Most major spacefaring nations have an agency that decides what can go into space from areas and organizations under their control. Without a referee, satellites will collide more often, and the resulting space-junk will collide with even more satellites.
> the whole point of starlink is low Earth orbit
And the problem with that is that there are limits to what can be put there without interfering with other uses. Other nations (and astronomers!) are already unhappy with the size of Starlink's constellation of low-earth satellites. They will *really* be unhappy if the US allows them to put 30K satellites there.
Their plan to fix the congestion and slowness involves launching 30,000 satellites, which IMO, is too many for any one country to approve. Space belongs to all of us, and we should not allow one country or one company to consume every possible orbital "slot".
Maybe they should boost their satellites into a higher orbit, so they won't need as many ... which comes with its own problem: latency. And maybe they should look into something like Google / Alphabet's Project Loon. https://x.company/projects/loon/
I like that they distributed many of the patents when they wound down the project, and that they signed a non-assertion pledge for many others. Hopefully, someone will utilize this knowledge to create a viable ISP for unserved and underserved low-income areas of the planet. Also: https://x.company/projects/taara/ is a great thing. Congrats to Alphabet / Google.

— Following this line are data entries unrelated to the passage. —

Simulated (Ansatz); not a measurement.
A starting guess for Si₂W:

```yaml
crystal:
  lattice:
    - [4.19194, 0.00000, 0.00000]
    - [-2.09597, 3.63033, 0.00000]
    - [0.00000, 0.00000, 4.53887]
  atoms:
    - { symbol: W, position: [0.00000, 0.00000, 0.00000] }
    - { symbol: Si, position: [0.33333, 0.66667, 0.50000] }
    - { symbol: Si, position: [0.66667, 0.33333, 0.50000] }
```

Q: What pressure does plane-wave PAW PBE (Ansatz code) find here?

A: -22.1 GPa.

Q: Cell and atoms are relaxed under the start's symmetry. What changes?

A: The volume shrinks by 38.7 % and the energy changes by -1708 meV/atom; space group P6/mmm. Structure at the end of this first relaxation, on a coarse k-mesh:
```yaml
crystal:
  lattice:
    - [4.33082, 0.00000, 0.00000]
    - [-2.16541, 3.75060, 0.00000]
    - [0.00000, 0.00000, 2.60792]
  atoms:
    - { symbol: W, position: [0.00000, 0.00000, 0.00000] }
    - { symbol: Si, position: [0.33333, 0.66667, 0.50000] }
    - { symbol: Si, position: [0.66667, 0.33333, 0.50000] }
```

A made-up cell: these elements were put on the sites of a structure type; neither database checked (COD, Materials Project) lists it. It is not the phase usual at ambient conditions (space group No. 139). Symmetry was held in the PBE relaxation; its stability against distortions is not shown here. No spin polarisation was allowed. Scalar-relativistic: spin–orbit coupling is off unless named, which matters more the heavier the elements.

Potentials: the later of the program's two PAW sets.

@gnu2 This is what economists would call an externality. Some of the costs of having those satellites in LEO isn't borne by #StarLink / #SpaceX, but by competitors, by the non-profit research organizations and government agencies who conduct astronomy, and lastly by people in general around the world. By spreading those costs out that way, it makes it harder to successfully pursue an objection, but we all suffer for it.
An analogy would be putting up a giant factory with giant coal-fired boilers belching thick black smoke into the air. It costs the company nothing once the smoke is released, but the surrounding communities and those that are downwind certainly will pay for those smoke stacks.
So, no. I do not support letting anyone put whatever quantity of satellites they want into low-earth orbit. Put in something similar to the Project Loon balloons (which were able to keep themselves over an assigned area) or launch fewer satellites and put them in higher orbits where they can cover larger areas at once.